This time of year, the student solidarity march has been organized again by many progressive student organisations. The nationwide student solidarity marches started in November 2018 and represented a coming together of student organisations on the political left. The resulting Student Action Committee (SAC) comprised 28 organisations whose principal goal was the restoration of student unions, which had been prohibited on university campuses since the reign of General Zia ul Haq. Around this central demand, students voiced several grievances, including the security and militarisation of campuses, the stifling of academic freedoms, the criminalization of cultural expression, and sexual harassment. It also became outspoken on the withdrawal of quotas and subsidies for students from marginalised ethnic backgrounds.
But the governmental repression is likely to divert campaigners’ energy, diminishing their capacity to sustain spectacular mobilisations. In the November 2020 marches, the organisers faced retaliation in the form of sedition charges (colonial-era legislation) and termination from academic teaching positions (an example of how neoliberal techniques like contractual hiring can be used to stifle constitutional freedoms). One of the organisers arrested for sedition was released after a four-month-long media and legal defense battle that lasted until April 2020.
Two factors primarily influence the evolution of student politics in Pakistan, oppression by the state and co-option by the political parties. These two factors have ignited increasing violence in student politics and decreased student movements’ impact on national politics at large. The populism politics in Pakistan also have molded the political consciousness of current youth in Pakistan.
Today, we see even populist parties like Tehreek-e-Insaaf Pakistan also came into power from the tangible support of young Pakistanis. Putting all hope in political development by populist parties like the PTI, on the other hand, has proven risky. Political apathy has become more prevalent among middle-class youth, which has developed over several decades because of demographic changes. The student organisations come under the clutch of patronage by political parties, which only give students a ‘token representation’ in the national policies or the campus.
As a result, these student organisations quickly devolve into violence and cronyism. These could be the consequences of the ban on student unions. This has given inception to a Kalashnikov culture among students on the campuses as well. It would be a superficially generalized perception to claim that students are currently depoliticised. The students may not be depoliticized, but the campuses may perpetuate the narrative-building that conforms to populist ideals and military-bureaucratic structure. Many students who are marginalised or those who can institute reforms and structural changes are otherized more.
Students in Balochistan also been at the forefront on many occasions, leading to fruitful results. Understanding the mechanisms of violence and insurgency in Balochistan can be aided by the thinking patterns of educated youth. In the past four decades, the state has exerted considerable effort to develop apolitical students in the university. It has achieved chiefly its objective, but a critical albeit small, non-apolitical minority persists.

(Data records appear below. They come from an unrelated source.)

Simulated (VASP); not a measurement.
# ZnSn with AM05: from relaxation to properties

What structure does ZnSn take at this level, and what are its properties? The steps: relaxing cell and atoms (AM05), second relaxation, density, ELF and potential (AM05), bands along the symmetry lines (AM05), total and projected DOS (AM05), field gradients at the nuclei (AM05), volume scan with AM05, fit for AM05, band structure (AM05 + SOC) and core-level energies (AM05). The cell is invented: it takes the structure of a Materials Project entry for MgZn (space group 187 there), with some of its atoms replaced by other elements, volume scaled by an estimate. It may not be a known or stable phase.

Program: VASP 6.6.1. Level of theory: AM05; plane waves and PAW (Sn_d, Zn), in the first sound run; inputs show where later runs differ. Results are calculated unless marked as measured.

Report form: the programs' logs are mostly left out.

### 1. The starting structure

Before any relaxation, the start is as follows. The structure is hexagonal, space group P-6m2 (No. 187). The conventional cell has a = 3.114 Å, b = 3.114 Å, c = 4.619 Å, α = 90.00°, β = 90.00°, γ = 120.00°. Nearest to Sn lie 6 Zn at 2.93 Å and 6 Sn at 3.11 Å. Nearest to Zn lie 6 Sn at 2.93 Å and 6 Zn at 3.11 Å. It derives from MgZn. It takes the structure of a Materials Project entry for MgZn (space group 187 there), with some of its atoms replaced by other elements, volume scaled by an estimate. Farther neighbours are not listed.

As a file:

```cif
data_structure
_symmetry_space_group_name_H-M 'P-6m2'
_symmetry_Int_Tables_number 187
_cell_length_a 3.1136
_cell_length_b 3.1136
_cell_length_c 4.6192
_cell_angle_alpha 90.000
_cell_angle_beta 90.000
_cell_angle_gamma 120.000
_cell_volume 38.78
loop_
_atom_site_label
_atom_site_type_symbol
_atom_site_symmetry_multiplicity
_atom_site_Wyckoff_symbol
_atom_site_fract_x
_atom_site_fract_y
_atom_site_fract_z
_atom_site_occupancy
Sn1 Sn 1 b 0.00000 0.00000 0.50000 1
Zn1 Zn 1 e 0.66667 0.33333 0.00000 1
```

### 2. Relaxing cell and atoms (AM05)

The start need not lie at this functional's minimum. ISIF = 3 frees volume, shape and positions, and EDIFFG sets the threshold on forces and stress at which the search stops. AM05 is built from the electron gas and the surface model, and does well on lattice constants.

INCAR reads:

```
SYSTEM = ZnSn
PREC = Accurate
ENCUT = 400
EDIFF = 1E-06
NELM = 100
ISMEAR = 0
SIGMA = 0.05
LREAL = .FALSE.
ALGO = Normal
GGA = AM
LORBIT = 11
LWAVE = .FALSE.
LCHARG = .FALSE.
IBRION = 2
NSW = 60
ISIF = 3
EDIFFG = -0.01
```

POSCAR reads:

After nearly four decades, the Sindh government has attempted to reverse the trend by lifting the prohibition on student unions in the province, and one can anticipate student politics to contribute to a more robust social and political awareness among the youth. The impact of the neocolonial political system is still most pronounced among minority ethnicities in remote regions beyond the core districts of Punjab. The state has divided student politics, yet numerous student organisations have survived.
In Pakistan, these social and economic changes have transpired alongside the continuity of a neo-colonial political system. Instead, it has strengthened the neo-colonial system in the peripheries since the inception of Pakistan. The real reason for the political apathy among many students is the commercialization and commodification of education, which has now become the most profitable business.
After the ban on students’ unions, the most controlled process started by dividing students on different regional, religious, sectarian, ethnic, and linguistic bases. In the majority of educational institutions student organisations rose against tyranny in the 60s, 70s, and 80s but today the suppression and ideological insecurities may not have materialised the collective will always, yet the struggle never ceased.
The politics of dissent and Islamization for the hegemony have predominantly redefined the political realities of Pakistan. In the case of Pakistan, undemocratic military regimes also had given momentum to contentious politics that erupted from middle-class students. Today in Pakistan, many young Progressives are on the frontlines of resistance movements—imperialist wars, state repression, dispossession, class/caste exploitation, violence, climate change, patriarchal norms, privatisation of the public sphere, land-grabbing, and so much more.
Revolutionary politics also have given a great appeal to the majority of people, but in the long run, it has remained conspicuous by its absence because many middle-class young people are imbued with a hegemonic aspiration. In the increasingly digitalized world, political realities and the political imagination are rapidly changing more than ever. Between the politics of fear and desire, there are burgeoning contradictions. However, it is evident that the collective struggle of students in Pakistan has evolved as well. The non-institutionalized form of politics in which students have historically played vital roles has also shaped the intellectual history of student politics.